Re: Ceph + VMware + Single Thread Performance

Nick Fisk <nick@xxxxxxxxxx> · Thu, 21 Jul 2016 13:33:19 +0100

> -----Original Message-----
> From: wr@xxxxxxxx [mailto:wr@xxxxxxxx]
> Sent: 21 July 2016 13:23
> To: nick@xxxxxxxxxx; 'Horace Ng' <horace@xxxxxxxxx>
> Cc: ceph-users@xxxxxxxxxxxxxx
> Subject: Re:  Ceph + VMware + Single Thread Performance
> 
> Okay and what is your plan now to speed up ?

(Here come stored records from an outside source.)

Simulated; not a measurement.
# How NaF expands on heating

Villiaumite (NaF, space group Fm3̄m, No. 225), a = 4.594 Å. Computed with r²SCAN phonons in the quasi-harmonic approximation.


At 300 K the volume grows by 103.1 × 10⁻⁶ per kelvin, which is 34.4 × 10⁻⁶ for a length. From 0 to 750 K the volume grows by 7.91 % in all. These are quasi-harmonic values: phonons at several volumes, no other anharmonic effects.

Now I have come up with a lower latency hardware design, there is not much further improvement until persistent RBD caching is implemented, as you will be moving the SSD/NVME closer to the client. But I'm happy with what I can achieve at the moment. You could also experiment with bcache on the RBD.

> 
> Would it help to put in multiple P3700 per OSD Node to improve performance for a single Thread (example Storage VMotion) ?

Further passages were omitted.